Improving Arkansans’ access to low-cost financing for energy efficiency projects and removing barriers to the spread of homemade renewable energy were among the priorities announced Thursday by the Arkansas Advanced Energy Association.

The association, a trade group advocating advanced energy technologies, detailed its wish list in a policy statement coinciding with the session of the state General Assembly that opened Monday. The group’s focus includes the Property Assessed Clean Energy finance program, known as PACE, and two items before the state Public Service Commission involving energy generated on-site by Arkansas homeowners and businesses.

The association’s new executive director, Katie Laning Niebaum, said the the advanced energy sector will be a key Arkansas industry this century, and that the AAEA will stress policies to aid the development, manufacturing and use of these technologies.

A recent study by the group identified 770 advanced energy companies doing business in Arkansas, with reported annual sales of more than $1.7 billion and about 16,000 employees. Some 60 percent of those jobs are tied to energy savings equipment and services.

PACE and Arkansas Energy Performance Contracting — a program administered by the Arkansas Energy Office to help taxpayer-funded public entities reduce energy costs and improve their buildings — are the top legislative priorities, Niebaum said in a news release.

Outside the Legislature, the association is an intervening party in two PSC dockets involving net metering and distributed generation, which both involve renewable-energy generation projects at homes and businesses. Net metering is the process by which homeowners with solar panels or other renewable sources receive credit from utilities for the power they put onto the grid, and distributed generation refers more generally to power generated at the point of consumption.
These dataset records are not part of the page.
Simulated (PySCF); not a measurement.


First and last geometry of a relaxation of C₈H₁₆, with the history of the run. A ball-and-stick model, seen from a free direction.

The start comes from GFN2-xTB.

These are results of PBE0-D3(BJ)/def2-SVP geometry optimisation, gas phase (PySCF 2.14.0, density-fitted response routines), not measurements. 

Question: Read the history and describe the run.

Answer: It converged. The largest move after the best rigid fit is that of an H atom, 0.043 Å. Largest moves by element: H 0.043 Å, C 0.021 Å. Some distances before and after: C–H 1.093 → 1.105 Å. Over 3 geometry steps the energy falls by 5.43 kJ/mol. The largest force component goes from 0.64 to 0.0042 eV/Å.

Under the PACE program, which was recently used to provide about $650,000 for energy upgrades in a $6.5 million, 50-unit apartment complex breaking ground on Aldersgate Road in Little Rock, commercial property owners can obtain loans for 100 percent of the costs of energy projects and pay off the debt through special assessments on their property tax bills. The financing is accomplished through the creation of energy improvement districts, with loan payments calculated to be less than the amount of energy savings over time. This allows most business owners to increase their cash flow and avoid bearing the upfront costs of energy-saving upgrades.

But the program needs technical changes to reach its full potential, the AAEA says, pledging to advocate for those changes.

The Energy Performance Contracting program, known as AEPC, has been in operation for two years, enabling state agencies, colleges, cities and counties to cut energy costs while improving comfort and quality in public buildings. Public entities can also addressed deferred maintenance issues at no upfront cost under the program, which will also get great attention from the AAEA.

“Since our launch in 2012, we have built a strong record of policy achievements to help Arkansas’ advanced energy industry drive economic development and job creation across the state,” Niebaum said. “Working with policymakers, our members and other stakeholders, we look forward to building on this successful foundation to grow our advanced energy economy.”

Part of that work includes the intervention in the PSC dockets, numbered 16-027-R and 16-028-U. In the first docket, the AAEA is supporting net metering customers as the state establishes guidelines for generating capacity limits and a revised rate structure for home-generated power. Consideration of the rate structure has been assigned to a Net Metering Working Group consisting of all interested parties, including the AAEA, which is arguing strongly that existing net-metering customers be grandfathered in permanently under current rates.

The second docket represents a historic attempt by the PSC to consider the full range of distributed generation issues more broadly, the AAEA said in a news release, adding that the group is using the opportunity to suggest several policy changes.

Another priority for the group is to continue its participation in Parties Working Collaboratively (PWC) to assist the state’s seven public utilities in energy efficiency programs. The goal is to aid the utilities in developing a plan for extending these power-saving programs through 2019.